To quickly provide your mongot
deployment with a healthy balance of
resources for most general use cases, a small or medium High-CPU node is
often an effective starting point. This configuration provides a solid
foundation for common search workloads.
For more precise resource provisioning tailored to a specific workload, review the following pages:
These pages offer guidance on mission-critical applications, or when higher-fidelity optimization is required.
Note
Sizing resources for search and vector search workloads is an iterative process. These examples represent a starting point, but advanced considerations and measurements may be required for sizing a specific workload.
Workload Classes
mongot
deployments fall into two classes:
Low-CPU (suitable for lower data volumes and vector search)
High-CPU (suitable for higher data volumes and full-text search)
Use the following guidance to select a starting configuration that matches your application's needs.
Low-CPU Workloads
The low-CPU archetype is ideal for vector search applications or low data volumes where memory is prioritized over raw CPU power. These nodes typically have an 8:1 RAM-to-CPU ratio. A key factor in determining the appropriate size category is an estimate of your expected total vector size. To see reference vector size ranges, refer to the table in the Select a starting size step of the Introduction.
The following table shows recommendations for memory, storage, and CPU cores based on your expected workload in Low-CPU deployments:
Workload Size Category | Default Memory (GB) | Default Storage (GB) | CPU Cores |
---|---|---|---|
Small | 8 - 16 | 50 - 100 | 1 - 2 |
Medium | 32 - 64 | 200 - 400 | 4 - 8 |
Large | 128 - 256 | 800 - 1600 | 16 - 32 |
Additional considerations:
Small: Suitable for initial testing or very small vector search applications.
Medium: Suitable for growing vector search use cases or moderate data volumes.
Large: Suitable for substantial vector search applications or larger low-CPU-intensive workloads.
High-CPU Workloads
The High-CPU archetype is designed for general-purpose full-text search workloads where queries are more CPU-intensive. These nodes typically have a 2:1 RAM-to-CPU ratio. Key factors in determining the appropriate size category include the required throughput (QPS) and the expected indexing load. The volume of inserts can serve as a proxy for indexing load. More inserts generally indicate a higher level of indexing activity. To see reference QPS ranges, refer to the table in the Select a starting size step of the Introduction.
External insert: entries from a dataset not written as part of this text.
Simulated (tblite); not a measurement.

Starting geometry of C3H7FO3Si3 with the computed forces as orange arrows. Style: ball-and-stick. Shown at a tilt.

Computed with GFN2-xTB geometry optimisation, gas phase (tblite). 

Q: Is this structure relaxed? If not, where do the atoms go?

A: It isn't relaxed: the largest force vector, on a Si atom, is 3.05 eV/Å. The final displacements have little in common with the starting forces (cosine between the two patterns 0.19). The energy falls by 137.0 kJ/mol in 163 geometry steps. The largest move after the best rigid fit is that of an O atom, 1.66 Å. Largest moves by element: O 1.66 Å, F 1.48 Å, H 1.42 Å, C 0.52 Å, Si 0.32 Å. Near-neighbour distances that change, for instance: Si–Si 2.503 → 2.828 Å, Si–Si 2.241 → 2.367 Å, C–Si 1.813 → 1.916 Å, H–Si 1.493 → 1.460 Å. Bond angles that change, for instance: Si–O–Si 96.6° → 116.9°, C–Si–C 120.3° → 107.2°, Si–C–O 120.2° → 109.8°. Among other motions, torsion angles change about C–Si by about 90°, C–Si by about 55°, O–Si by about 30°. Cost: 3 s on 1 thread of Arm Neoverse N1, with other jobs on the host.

The following table shows recommendations for memory, storage, and CPU cores based on your expected workload in High-CPU deployments:
Workload Size Category | Default Memory (GB) | Default Storage (GB) | CPU Cores |
---|---|---|---|
Small | 4 - 8 | 100 - 200 | 2 - 4 |
Medium | 16 - 32 | 400 - 800 | 8 - 16 |
Large | 64 - 96 | 1600 - 2400 | 32 - 48 |
Additional considerations:
Small: A starting point for full-text search with moderate query rates. A minimum setup of two small nodes (4 CPUs total) supports roughly 40 QPS.
Medium: Suitable for more active full-text search applications with higher query throughput.
Large: Suitable for demanding full-text search, heavy indexing, or substantial query workloads.
Considerations for Large Vector Search Workloads
Vector search is a key focus area for AI applications. Modern techniques like automatic binary quantization are shifting the primary resource constraint from RAM to storage. Binary quantization makes indexes more storage-constrained.
In these cases, consider a Low-CPU class node with a large amount of storage available. The large storage supports full-fidelity vector embeddings and the quantized version of the source vector embeddings. This alignment of resources to workload ensures you can build and scale modern AI applications efficiently and economically.